Amir Naderi's 1985 film, The Runner, was one of the first post-Revolution masterpieces of the Iranian New Wave to garner international attention. By this time, Naderi had already made several artful and challenging films, including the grim drama Tangsir (1973), that helped establish his thematic concerns: the suffering and exploitation of the poor and the transcendent necessity of standing up to injustice. The Runner, with its extended poetic montage, sparse dialogue, and haunting, crystalline photography, offers something uniquely powerful.
The film's plot is elementally simple: an orphan boy, Amiro (Madjid Niroumand in a blisteringly intense performance), struggles to survive. He works odd jobs (shining shoes, collecting bottles, and selling ice water) and runs races with his friends. As a boy on the street he's vulnerable: bigger kids steal the bottles he collects, a foreigner accuses him of stealing his lighter, magazine sellers shoo him away from their stands. After each indignity Amiro solemnly soldiers on. When alone, though, he screams at the ships in the distance, begging them, "Take me with you!"
The Runner presents a deeply resonant existential tale. Naderi, who based the film on his own childhood, crafts a clever and effective motif as Amiro continually reaches out to grasp the things he sees: a ship in the distance, a plane behind a chain-link fence, a moving train. These objects are only stand-ins for what the boy really lacks: control of his own destiny.

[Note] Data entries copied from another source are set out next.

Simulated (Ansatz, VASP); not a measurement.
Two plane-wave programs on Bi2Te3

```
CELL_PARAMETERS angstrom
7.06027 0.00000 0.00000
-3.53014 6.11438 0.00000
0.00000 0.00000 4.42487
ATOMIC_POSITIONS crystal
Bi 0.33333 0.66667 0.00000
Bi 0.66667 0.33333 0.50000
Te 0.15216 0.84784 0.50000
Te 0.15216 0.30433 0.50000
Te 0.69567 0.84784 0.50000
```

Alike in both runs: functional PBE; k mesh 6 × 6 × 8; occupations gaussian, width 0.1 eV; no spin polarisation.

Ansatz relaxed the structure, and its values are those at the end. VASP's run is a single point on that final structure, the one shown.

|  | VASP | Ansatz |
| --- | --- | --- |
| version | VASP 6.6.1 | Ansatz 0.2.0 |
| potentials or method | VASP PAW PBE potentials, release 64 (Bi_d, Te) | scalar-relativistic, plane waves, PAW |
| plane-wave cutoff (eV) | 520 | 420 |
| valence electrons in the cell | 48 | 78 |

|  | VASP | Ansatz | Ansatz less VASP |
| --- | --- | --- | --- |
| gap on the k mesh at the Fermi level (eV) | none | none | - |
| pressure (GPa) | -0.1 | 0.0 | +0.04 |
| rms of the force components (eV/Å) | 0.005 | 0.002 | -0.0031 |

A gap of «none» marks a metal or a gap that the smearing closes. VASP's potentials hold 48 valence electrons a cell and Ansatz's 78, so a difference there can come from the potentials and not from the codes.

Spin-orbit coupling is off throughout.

The Runner is a deliriously beautiful film seething with righteous anger. In its most shattering sequence, Amiro and his friends race across a rocky field, surrounded by towers of flame, toward a block of melting ice. In slow motion, they trip one another in order to get ahead. It's a hellish vision of competition and human frailty. When Amiro reaches the ice first, he celebrates madly. As he does, though, one of the boys reaches out, exhausted and thirsty. Amiro shares his prize and he and his friends quench their thirst together in the arena of flames, showing that even in the most desperate of situations there can be compassion.